Last week, the United States Court of Appeals for the Federal Circuit issued a decision giving losing parties the right to a do-over in numerous recent Patent Trial and Appeal Board (PTAB) cases. Arthrex, Inc. v. Smith & Nephew, Inc., No. 2018-2140 (Fed. Cir. Oct. 31, 2019). The Appointments Clause in the U.S. Constitution prescribes two different methods to name individuals to fill official governmental positions: higher level positions – ambassadors, justices of the Supreme Court, and other important "Officers of the United States" – require a presidential nomination and the advice and consent of the Senate; "inferior Officers" can be appointed as Congress determines. On which side of this line do PTAB Administrative Patent Judges (APJs) fall? APJs adjudicate proceedings challenging patent validity such as inter partes review (IPR) proceedings. By statute, APJs are appointed by the secretary of commerce, in consultation with the director of the U.S. Patent and Trademark Office (USPTO), and may be removed "only for such cause as will promote the efficiency of the service." 5 U.S.C. § 7513(a). The Federal Circuit declared that the process for naming APJs, when coupled with the restrictions on their removal, violates the Appointments Clause.

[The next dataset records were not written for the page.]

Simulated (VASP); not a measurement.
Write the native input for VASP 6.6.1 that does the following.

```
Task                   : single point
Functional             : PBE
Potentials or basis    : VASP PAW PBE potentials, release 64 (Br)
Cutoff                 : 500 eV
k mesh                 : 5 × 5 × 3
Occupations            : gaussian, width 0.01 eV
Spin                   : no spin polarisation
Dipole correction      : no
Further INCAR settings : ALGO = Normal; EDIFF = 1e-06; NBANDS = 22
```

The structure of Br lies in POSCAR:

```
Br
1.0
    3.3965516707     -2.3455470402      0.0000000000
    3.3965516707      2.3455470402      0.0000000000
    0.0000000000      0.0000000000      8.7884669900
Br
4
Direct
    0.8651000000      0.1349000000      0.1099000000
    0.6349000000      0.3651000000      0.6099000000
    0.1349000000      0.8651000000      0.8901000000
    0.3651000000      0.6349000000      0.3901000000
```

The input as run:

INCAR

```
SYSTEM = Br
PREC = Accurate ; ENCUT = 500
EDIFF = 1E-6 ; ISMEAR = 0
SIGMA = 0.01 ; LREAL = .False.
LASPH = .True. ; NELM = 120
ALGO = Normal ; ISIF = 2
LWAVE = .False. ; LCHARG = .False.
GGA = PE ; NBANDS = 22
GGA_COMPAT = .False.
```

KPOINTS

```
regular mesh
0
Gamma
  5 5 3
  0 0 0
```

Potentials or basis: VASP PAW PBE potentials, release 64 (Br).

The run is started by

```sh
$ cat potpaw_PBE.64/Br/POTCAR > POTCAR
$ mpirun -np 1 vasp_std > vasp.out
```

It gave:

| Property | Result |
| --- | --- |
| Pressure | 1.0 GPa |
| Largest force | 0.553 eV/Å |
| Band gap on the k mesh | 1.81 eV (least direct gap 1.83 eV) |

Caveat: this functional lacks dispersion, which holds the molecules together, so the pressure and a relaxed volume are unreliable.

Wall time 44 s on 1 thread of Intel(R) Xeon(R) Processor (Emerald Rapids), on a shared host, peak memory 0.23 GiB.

To remedy this problem, the court essentially made APJs less important officers, by invalidating the statutory limitation on their removal from office. Thus, the director of the USPTO may now dismiss APJs. The court declared this fix would insulate future patent validity decisions from challenge. The court nonetheless vacated and remanded the case before it for decision by a new panel of APJs.

The court recognized its decision would affect other cases "where final written decisions were issued and where litigants present an Appointments Clause challenge on appeal." (Slip op. at 25.) Because parties may appeal PTAB decisions by filing a notice of appeal with the director within 63 days after the date of final written decision (or the decision on any motion for rehearing), validity decisions going back at least to the beginning of September (and longer in the case of decisions for which rehearing was sought or a party can establish excusable neglect) may be upended.

The Arthrex Case

Arthrex, Inc. owns U.S. Patent No. 9,179,907, which is directed to a knotless suture securing assembly. Smith & Nephew, Inc. and Arthrocare Corp. petitioned for IPR of 12 claims of the '907 patent. The director instituted the IPR, and a panel of three APJs subsequently determined all of the claims at issue to be invalid as anticipated by the prior art. On appeal, Arthrex argued the APJs had been unconstitutionally appointed by the secretary of commerce. Though the Federal Circuit had discretion not to hear the argument, which had not been raised at the PTAB, the court did so because the case implicated "important structural interests and separation of powers concerns" and the issue could have "a wide-ranging effect on property rights and the nation's economy." (Slip op. at 5.)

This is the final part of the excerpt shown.